BY DAVID SIDERS Sacramento Bee
Gov. Jerry Brown signed legislation Thursday granting driver's licenses to undocumented immigrants, reversing his position on an issue legislative Democrats have pressed for years.
Brown signed the bill at a ceremony in Los Angeles, the state's largest media market. The Democratic governor was scheduled to travel to Fresno this afternoon for a second ceremony promoting the bill's enactment.
The legislation is the latest in a series of victories for undocumented immigrants in California. Brown signed legislation in 2011 allowing undocumented immigrant college students to receive public financial aid, and he approved a measure last year making driver's licenses available to some undocumented immigrants who came to the United States as children and are allowed to work here under federal rules.

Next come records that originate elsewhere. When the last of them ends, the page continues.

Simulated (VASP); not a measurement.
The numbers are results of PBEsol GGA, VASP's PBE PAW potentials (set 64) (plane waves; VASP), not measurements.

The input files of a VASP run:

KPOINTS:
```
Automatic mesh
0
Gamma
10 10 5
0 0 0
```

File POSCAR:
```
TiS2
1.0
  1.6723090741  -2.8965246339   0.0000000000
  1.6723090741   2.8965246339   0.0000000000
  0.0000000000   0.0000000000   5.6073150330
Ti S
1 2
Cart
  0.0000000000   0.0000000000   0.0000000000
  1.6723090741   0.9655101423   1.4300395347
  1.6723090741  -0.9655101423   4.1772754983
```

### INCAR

Brown said in his 2010 campaign for governor that he opposed making driver's licenses available to undocumented immigrants. He called the measure a "little piecemeal" solution that "sends the wrong signal," and he urged comprehensive immigration policy changes instead.
Brown said last month that he changed his mind because of "foot-dragging on the part of Congress and not creating immigration reform."
Assembly Bill 60, by Assemblyman Luis Alejo, D-Watsonville, requires the Department of Motor Vehicles to issue driver's licenses to undocumented immigrants by Jan. 1, 2015. The license must include a mark distinguishing it from a regular license, such as the letters "DP," for driving privilege, instead of "DL," for driver's license.
The license also is required to include a notice that it is only to drive a vehicle and does not establish eligibility to register to vote or obtain employment or public benefits.
Immigrant advocates say driver's licenses will protect undocumented immigrants from fines and from having their vehicles impounded in routine traffic stops, while reducing the number of motorists who are untrained, untested and uninsured.
Most Republicans in the Legislature voted against the measure. Opponents say it will reward non-citizens for entering the country illegally and will encourage illegal immigration.
According to a legislative analysis, 1.4 million undocumented immigrants could seek licenses over three years.